Thoughts on the American Public Education – Bandages on a Leviathan

The Disaster Spiral... if it were a staircase

(This picture reminds me of Zizek on Suicide, but it has nothing to do with that, it is only a disaster spiral!)

I have little knowledge on education, except what I have from experience. My thoughts here are not based on any facts nor any theory of one sort or the other, but they are nevertheless my thoughts…

An ideal high school environment would not promote competition but cooperation. Testing would be near abolished, and the teaching system for different grade levels would be consistent, coherent, insightful, and relevant throughout. Organizational and time management skills would be promoted at a less superficial level (as they now are), and homework would be kept at an ideal medium where classes distributed the workload proportionate to each other. Sports and school spirit would not be as heavily emphasized; rather general physical and mental education should be seen as inherent to the schooling system. Drug and alcohol use would be entirely nonexistent, and bullying would be kept at a minimum by choice of the students not force of the faculty. Ethics, philosophy, religion, arts, literature, and other liberal arts/humanities classes would be to some degree mandatory. This way, stress caused by competition, testing, unnecessary learning, peer pressure, and bullying would be rendered annul.

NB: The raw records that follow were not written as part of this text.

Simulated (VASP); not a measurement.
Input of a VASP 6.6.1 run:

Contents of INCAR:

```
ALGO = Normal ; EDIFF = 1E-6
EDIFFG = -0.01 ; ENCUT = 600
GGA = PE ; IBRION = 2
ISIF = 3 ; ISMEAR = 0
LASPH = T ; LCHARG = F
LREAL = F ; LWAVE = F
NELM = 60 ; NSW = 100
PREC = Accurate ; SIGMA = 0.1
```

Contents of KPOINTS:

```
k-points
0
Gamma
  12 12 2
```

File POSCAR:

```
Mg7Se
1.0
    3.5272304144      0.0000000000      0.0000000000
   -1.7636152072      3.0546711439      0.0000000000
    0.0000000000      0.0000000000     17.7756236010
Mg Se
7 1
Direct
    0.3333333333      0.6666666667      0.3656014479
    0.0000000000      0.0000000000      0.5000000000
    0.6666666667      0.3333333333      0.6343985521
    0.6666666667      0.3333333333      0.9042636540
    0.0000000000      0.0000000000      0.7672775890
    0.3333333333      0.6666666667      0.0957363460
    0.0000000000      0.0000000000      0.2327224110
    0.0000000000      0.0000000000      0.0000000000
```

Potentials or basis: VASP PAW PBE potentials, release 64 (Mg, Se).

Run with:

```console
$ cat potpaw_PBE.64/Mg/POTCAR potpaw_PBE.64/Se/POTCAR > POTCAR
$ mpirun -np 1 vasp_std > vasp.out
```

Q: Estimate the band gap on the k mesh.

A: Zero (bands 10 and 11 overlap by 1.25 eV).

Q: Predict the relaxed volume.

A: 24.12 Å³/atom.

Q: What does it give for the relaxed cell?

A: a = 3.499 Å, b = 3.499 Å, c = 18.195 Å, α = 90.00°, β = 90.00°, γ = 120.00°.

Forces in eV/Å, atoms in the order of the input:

School should become a more coherent system that teaches education each year in a well thought out methodical way (like that of Russia, China, etc.), while incorporating a greater liberal arts emphasis in the fields of philosophy, ethics, and religion (like that of most U.S. universities). Competition should be downplayed, not fueled – which leads to the likes of the Unabomber. Traditional orthodox Islāmic schooling exemplifies this. Schools should follow a teaching of science as that of Russia, which devotes multiple years to different subjects in a comprehensive and thought out way. Teaching as a profession should be highly regarded, as that of Finland. Ethics, philosophy, religion, arts, literature, and other liberal arts/humanities need to be revived. Physical education needs to be emphasized while general sport playing downplayed (we should go back to U.S. physical education of the former generation). Rote memory should not be promoted after age 7-8, as critical thinking skills are much more important. While under 7-8, children tend to absorb information, and what rote memory is important should be taught then (i.e. times tables).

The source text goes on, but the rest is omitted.